Baseball might not be the only thing on these players' minds
By Matthew Taylor
With the NCAA Tournament set to resume this evening, Roar from 34 got to wondering what March Madness looks like in the O's clubhouse. Here's a rundown of the colors - other than the Orange and Black - that the Birds bleed.
Who on the O's roster can do the most woofing so far about the brackets?
Two Orioles players can boast about their respective college teams having a No. 1 seed in the NCAA tournament; one can brag on a No. 2 seed with tournament victories over two of his teammates' schools; and a lone O is riding high as his No. 3 seeded team continues to advance in the Big Dance.
The No. 1 seeds belong to Jon Leicester (Memphis) and Brian Roberts (North Carolina).
Leicester received bad news this week about his assignment to Triple-A Norfolk. He can always take comfort in his Memphis Tigers, who advanced to the Sweet 16 over the weekend with a 77-74 victory over Mississippi State.
Leicester could've given grief on his way out the door to former Southern Miss Golden Eagle Chad Bradford, whose college team lost to Memphis in the Conference-USA Tournament, 69-53.
If Bradford needed a comeback (other than the fact that he's still on the Major League roster while Leicester is not), he could always brag about his team's hard partying coach, Larry Eustachy. Eustachy, you'll remember, did his best Georgie Porgie imitation at Iowa State by kissing girls at college parties. No word on whether said girls cried. We can only assume that they did.
Brian Roberts, meanwhile, has loyalties to the North Carolina Tar Heels. The Durham native's college is listed on MLB's web site as South Carolina. However, Roberts, a graduate of Chapel Hill High School, played two years at UNC, winning ACC Rookie of the Year and National Freshman of the Year in 1997, setting multiple UNC records in the process. He transferred to South Carolina after his father was fired as the Tar Heels coach following the 1998 season.

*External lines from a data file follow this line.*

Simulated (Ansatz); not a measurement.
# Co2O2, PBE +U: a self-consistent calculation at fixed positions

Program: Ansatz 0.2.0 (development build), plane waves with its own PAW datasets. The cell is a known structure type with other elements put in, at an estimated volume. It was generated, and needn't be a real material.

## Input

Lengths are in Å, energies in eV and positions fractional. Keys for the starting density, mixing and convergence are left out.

Despite his college team holding a No. 2 seed in the NCAA Tournament, former Texas Longhorn Brandon Fahey might well have the most bragging rights around the O's clubhouse. Fahey, a Dallas native, can pester teammates Jamie Walker and George Sherrill, both of whom attended Austin Peay. Texas defeated Austin Peay 72-54 in the first round of the NCAA tournament.
Walker and Sherrill make up half of half of Austin Peay's all-time representation in Major League baseball. Walker is also a proud member of the Austin Peay State University Athletic Hall of Fame. Sherrill can't lay claim to the same honor, but it's a heck of a story of how he took the long route from Austin Peay to the Majors.
Aubrey Huff, a former Miami student, can commiserate with Walker and Sherrill. Huff's Hurricanes also lost to Fahey's Longhorns, 75-72.
Rounding out the top seeds is Jeremy Guthrie, a Standford product whose No. 3 seeded Cardinal beat Marquette in overtime, 82-81, to advance to the Sweet Sixteen. O's fans can only hope that Guthrie, who led Stanford to within a game of a berth in the national championship game, eventually matches the success of former Oriole and Stanford ace, Mike Mussina.
Another Clubhouse Rivalry
Their respective teams aren't playing basketball any longer this season, but Rocky Cherry and Luke Scott still have plenty to talk about as rivals from Oklahoma and Oklahoma State, respectively.
Scott can take pleasure in Oklahoma's blowout loss to Louisville, 78-48, in the NCAA tournament's second round, but Cherry will surely remind him that Oklahoma State lost to Southern Illinois in the first round ... of the N.I.T.
A Final Intriguing Loyalty
Houston native Matt Albers may not have much to brag about when it comes to the NCAA tournament, but his connection to San Jacinto Community College in Texas still offers him plenty of basketball bragging rights, especially in this region.
San Jacinto, an NJCAA powerhouse, boasts two former ACC stars and current NBA players, both of whom have Maryland connections: former Terps superstar Steve Francis and Dunbar High graduate Sam Cassell.